FARM 2026: Huron Clean Water Project to wind down this year at council's direction
BY SHAWN LOUGHLIN
Earlier this month, amid tough budget considerations that saw the axing of numerous public outreach programs and more than a dozen employees, Huron County Council directed staff to wind down the Huron Clean Water Project, ending years of support of water conservation projects and millions and millions of dollars of investment in the community’s environmental infrastructure and safety.
While some existing funds are committed to projects still hanging on from 2025 and some that have been approved in the first few months of 2026, no further projects will be approved and the project’s reserves, which number in the hundreds of thousands of dollars, seemingly, will be redistributed throughout the county, though a final decision on that has yet to be made. Council has opted to not allocate the typical year’s $400,000 to the project for this year (which is annually topped up to $500,000 with $100,000 from the project’s reserves) and has asked the committee to return to council later this year with a plan to wind the program down by the end of the year. Furthermore, some councillors have expressed a desire to have the project’s finances cleaned up by the end of the year, meaning that nothing associated with the project will require funds in 2027.
During the difficult rounds of budget deliberations, several councillors fingered the project as a potential avenue for cost savings, saying that if council was considering dropping public-facing programs and, eventually, eliminating over a dozen positions, that handing out hundreds of thousands of dollars in grants year after year felt like something that should be considered for elimination.
Then, as council considered the budget again on March 4, it went ahead with the elimination of 13 positions - as opposed to capital cuts which, many made the case, will only deteriorate further and, in many cases, see costs rise if they’re not attending to - and swung the axe on the Huron Clean Water Project, asking the committee to devise a plan on how to wind the program down by the end of the year and to present it to council at a future meeting for further consideration.
The Huron Clean Water Project was created in 2004, with its first projects being completed the following year. Having just marked its 20th anniversary in 2024 (and its more official anniversary last year), there has been a lot of success to celebrate for the county and its partners in the project: the Ausable Bayfield and Maitland Valley Conservation Authorities.
As part of his annual update presentation to Huron County Council this year, Stewardship and Lands Manager for Ausable Bayfield Conservation Nathan Schoelier - one half of the project’s administrative team with Maitland Valley Conservation Authority Stewardship Projects Lead Ben Van Dieten - not only did he relay the good news of the project in the past 12 months, but he also illustrated the impact it has had since its inception.
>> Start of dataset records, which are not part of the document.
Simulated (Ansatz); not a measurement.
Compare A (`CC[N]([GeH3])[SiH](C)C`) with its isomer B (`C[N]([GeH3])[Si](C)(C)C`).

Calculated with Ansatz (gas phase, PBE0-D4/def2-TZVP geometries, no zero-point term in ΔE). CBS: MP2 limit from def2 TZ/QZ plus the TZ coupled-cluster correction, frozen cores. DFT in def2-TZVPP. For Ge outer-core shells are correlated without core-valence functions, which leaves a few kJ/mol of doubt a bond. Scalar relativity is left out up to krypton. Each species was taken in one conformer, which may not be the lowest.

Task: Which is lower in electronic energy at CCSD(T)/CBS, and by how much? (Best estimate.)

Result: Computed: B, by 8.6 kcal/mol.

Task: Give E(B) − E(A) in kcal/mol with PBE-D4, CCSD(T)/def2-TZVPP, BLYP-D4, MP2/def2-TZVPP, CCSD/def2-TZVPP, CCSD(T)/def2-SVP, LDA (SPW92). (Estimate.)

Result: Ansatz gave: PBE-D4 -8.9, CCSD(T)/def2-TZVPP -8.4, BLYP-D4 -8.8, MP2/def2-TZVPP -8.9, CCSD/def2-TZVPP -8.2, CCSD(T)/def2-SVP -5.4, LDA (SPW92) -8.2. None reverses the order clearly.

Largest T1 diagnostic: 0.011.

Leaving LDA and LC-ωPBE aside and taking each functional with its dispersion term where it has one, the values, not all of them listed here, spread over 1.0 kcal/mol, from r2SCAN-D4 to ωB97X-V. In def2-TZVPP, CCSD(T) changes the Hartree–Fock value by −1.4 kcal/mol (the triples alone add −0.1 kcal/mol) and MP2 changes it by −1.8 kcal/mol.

So, in 2025, the Huron Clean Water Project approved 279 projects throughout the county - the vast majority of the 285 applications that were submitted. Over $376,000 in project grants was approved by the Huron Clean Water Project Review Committee, which helped facilitate $1.2 million worth of projects, meaning that every dollar of the $500,000 provided by Huron County for the project was matched by well over $2.
Nearly half of those projects, 125 to be exact, were cover crop projects - the most popular category in the Huron Clean Water Project in recent years. Nearly $125,000 was granted to those 125 projects, which included nearly 8,300 acres of land.
This was followed by 81 tree-planting and naturalization projects for $138,256 in grant dollars, planting over 23,000 trees, and 20 invasive species management projects for $16,605 in grant funds. These projects aided the management of phragmites, Japanese knotweed, European buckthorn and more.
Since the program launched in 2004 and its first grants went ahead in 2005, 4,325 projects have been completed with a total project value of $18.5 million compared to just over $5 million in grants paid over that same period of time.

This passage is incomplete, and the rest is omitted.